Forest transition refers to a geographic theory describing a reversal or turnaround in land-use trends for a given territory from a period of net forest area loss (i.e., deforestation) to a period of net forest area gain. The term "landscape turnaround" has also been used to represent a more general recovery of natural areas that is independent of biome type.
Forest recovery resulting in net increases in forest extent can occur by means of spontaneous regeneration, active planting, or both.
There are two main paths in reforestation, one emerging from economic development and another from forest scarcity. There are many causes of transition, foremost, economic development leads to industrialisation and urbanisation, pulling the labour force away from the countryside to cities. For example, in Puerto Rico, industrial policies which subsidised manufacturing led to a transition towards urban sector manufacturing and service jobs, leading to land abandonment and forest regrowth. Furthermore, changes in agricultural technology make the most productive areas more agriculturally productive, concentrating agricultural production into those areas. Redistribution of labour resources from areas of low fertility to areas of greater fertility promotes regrowth in the areas experiencing depopulation.
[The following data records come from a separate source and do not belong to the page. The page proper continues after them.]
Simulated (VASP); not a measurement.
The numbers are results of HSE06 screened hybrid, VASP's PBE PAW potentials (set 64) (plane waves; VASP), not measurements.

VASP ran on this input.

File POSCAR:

Demand for forest products, especially wood, resulting from earlier deforestation, also creates market incentives to plant trees and more effectively manage forest resources. Due to forestry intensification, higher forest productivity saves remaining forests from exploitation pressures. Moreover, cultural responses to losses in forest area lead to government intervention to implement policies promoting reforestation.
A Kuznets curve analysis of the problem, where income leads to forest regrowth, has contradictory results, due to the complex interaction of income with many socioeconomic variables (e.g. democratisation, globalisation, etc.) The factors which drive deforestation also control the forest transition, promoting urbanisation, development, changing relative agricultural and urban prices, population density, demand for forest products, land tenure systems, and trade. Transitions involve a combination of socioeconomic feedbacks from forest decline and development.
Studies of forest transitions have been conducted for several nations as well as sub-national regions. Territories reported to have experienced forest transitions after the onset of industrialization include Bangladesh, China, Costa Rica, Cuba, Denmark, Canada, Dominican Republic, El Salvador, France, Greece, Gambia, Hungary, Ireland, Italy, Japan, Morocco, Norway, New Zealand, Portugal, Puerto Rico, Rwanda, Scotland, South Korea, Spain, Switzerland, the United States, the United Kingdom, and Vietnam. Furthermore, forest-transition dynamics have been documented for regions within Brazil, Ecuador, and Mexico.
The environmental effects of these forest transitions are very variable, depending on whether deforestation of old-growth forests continue, the proportions and types of tree plantations versus natural regeneration of forests, and the location and spatial configuration of the different types of forests. In southern Brazil, reforestation mainly occurred through tree plantations, replanting trees, increasing forest cover. And in Honduras, a transition to coffee growing led to abandonment of low-lying regions as coffee farmers moved to high-sloped highland regions.
The findings of returning forests in these widespread studies raise questions about the prospects of a worldwide forest transition, particularly given ongoing processes of forest loss in many parts of the world. Optimistic predictions would have a return of some 70 million hectares of forest by 2050. Yet, there are significant concerns which would dampen this enthusiasm, with local governance issues and the more structural looming shortage of productive land as human populations continue to increase. So far as significant increases in agricultural productivity are possible in developing countries, current under-utilised land reserves may not require exploitation.
A study on forest transition theory reported that over 60 years (1960–2019), "the global forest area has declined by 81.7 million ha", and concluded higher income nations need to reduce imports of tropical forest-related products and help with theoretically forest-related socioeconomic development and international policies.